Mobilization may aggravate Putin's problems

The mobilization of reservists announced by Vladimir Putin represents a further step in the escalation of tension in Ukraine and in the involvement of his country in the war, but this measure, if not accompanied by others, is not necessarily the solution to the problems of the Russian army in the conflict.

Thomas Osborne
Thomas Osborne
21 September 2022 Wednesday 03:30
17 Reads
Mobilization may aggravate Putin's problems

The mobilization of reservists announced by Vladimir Putin represents a further step in the escalation of tension in Ukraine and in the involvement of his country in the war, but this measure, if not accompanied by others, is not necessarily the solution to the problems of the Russian army in the conflict. Moreover, it could aggravate them.

Since the beginning of the invasion, the casualties on both sides have been enormous, to the point that several analysts have pointed out that the losses are comparable to those of certain phases of the Second World War, something exceptional in contemporary conflicts. Some estimates put Russian casualties since February at more than 50,000. From this point of view, the mobilization of 300,000 reservists has the purpose of recovering the numbers of initial combatants and also constituting refresher units, the lack of which has been one of the difficulties that Russia has had to face in the face of the recent Ukrainian counteroffensive and that in part explains the sinking of the front in the north.

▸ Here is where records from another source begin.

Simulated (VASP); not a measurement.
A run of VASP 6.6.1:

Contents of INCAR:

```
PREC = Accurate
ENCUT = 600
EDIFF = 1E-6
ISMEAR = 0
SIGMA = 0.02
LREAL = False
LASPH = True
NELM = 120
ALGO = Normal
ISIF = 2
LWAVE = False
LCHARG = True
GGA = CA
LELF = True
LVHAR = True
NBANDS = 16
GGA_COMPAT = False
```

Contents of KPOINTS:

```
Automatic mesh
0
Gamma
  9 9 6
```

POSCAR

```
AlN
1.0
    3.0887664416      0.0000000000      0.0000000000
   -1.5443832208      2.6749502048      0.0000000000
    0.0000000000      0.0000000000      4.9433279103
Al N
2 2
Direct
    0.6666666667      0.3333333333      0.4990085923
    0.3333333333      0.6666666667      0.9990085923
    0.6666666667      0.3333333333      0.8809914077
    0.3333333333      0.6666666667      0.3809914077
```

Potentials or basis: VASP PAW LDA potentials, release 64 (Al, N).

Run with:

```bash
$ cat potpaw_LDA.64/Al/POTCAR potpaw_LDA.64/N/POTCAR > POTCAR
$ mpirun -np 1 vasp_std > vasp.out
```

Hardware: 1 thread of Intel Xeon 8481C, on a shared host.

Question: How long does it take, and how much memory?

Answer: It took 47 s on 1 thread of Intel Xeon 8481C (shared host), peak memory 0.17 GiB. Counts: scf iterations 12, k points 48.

However, the Russian problems since the hostilities began have not only been related to men, but also to organization and command, with little autonomy for the units and an unusual number of high-ranking officers killed in combat; of the logistics chain, with the consequent lack of supplies aggravated by Western sanctions; poor equipment for soldiers; and of a technological nature, because the weapons supplied by Western countries have given the Ukrainian army an advantage at key moments.

None of these problems can be solved by mobilizing more soldiers alone: ​​sending thousands of soldiers to the front without adequate logistics or means, far from solving the problems, can aggravate them. Hence, Putin met with the heads of Russian industry to demand an increase in production.

A few days ago, Chicago University professor Paul Poast stressed that the key to Ukraine's success was due to the huge amounts of material delivered by Western countries and made an interesting comparison in which he pointed out that these aids are comparable to that the United States facilitated in the Second World War to the USSR and that were decisive against the Germans. The law of lend and lease, but in reverse.

The call-up, however, is limited. Calling up 300,000 reservists, who Putin said "have a certain military specialty and relevant experience," is still far from general mobilization. It remains to be seen whether or not it is easy and quick to incorporate these soldiers to the front, although of course they are supposed to be more effective than if it were a general mobilization, the effectiveness of which would be conditioned by the necessary preparation time. It also remains to be seen whether or not the measure may have consequences in the form of social unrest.

The professor of strategic studies at the University of Saint Andrews, Phillips P. O'Obrien, pointed out that if Putin really believes, as he said, that the West intends the division and destruction of Russia and does not resort to general mobilization, it is that “it is terrified of the possible reaction of public opinion.”

This idea has often been used by analysts to explain why only a relatively small part of Russia's potential has been mobilized in the current conflict. It is not a mere rhetorical argument, but there is enough background in Russian history to explain this fear. Parallels have often been drawn between the current invasion of Ukraine and the Russo-Japanese War of 1904-1905, which the Tsarist regime began thinking it would be a military parade and ended in humiliating disaster. For the historian Orlando Figes, that catastrophe sowed discontent throughout the country and started the revolutionary cycle.

In the case of the First World War, the Russian mobilization was logically much greater, in the same way that the catastrophe was. The first serious setback (the failed Prussian offensive) claimed a quarter of a million lives, a foretaste of military incompetence to come. The disastrous management of the conflict, the obsolescence of the tsarist armed forces and the deficient means and equipment of the soldiers caused millions of casualties, massive desertions and, finally, a strong social discontent that would be one of the main ingredients of the October revolution 1917. The Bolsheviks made peace with the Germans in March 1918.

Likewise, the discontent derived from the invasion of Afghanistan (1979), in which recruits were mobilized, has been used as an element that eroded the communist regime in its last years.

The Russian-Soviet military culture has historically been characterized by the fact that in defeats, but also in victories, its own casualties have been considerable, well above those of contemporary armies. This pattern seems to hold true for the Ukraine conflict as well, though times are changing and the country's ruling class may be more cautious than in the past, if only a little.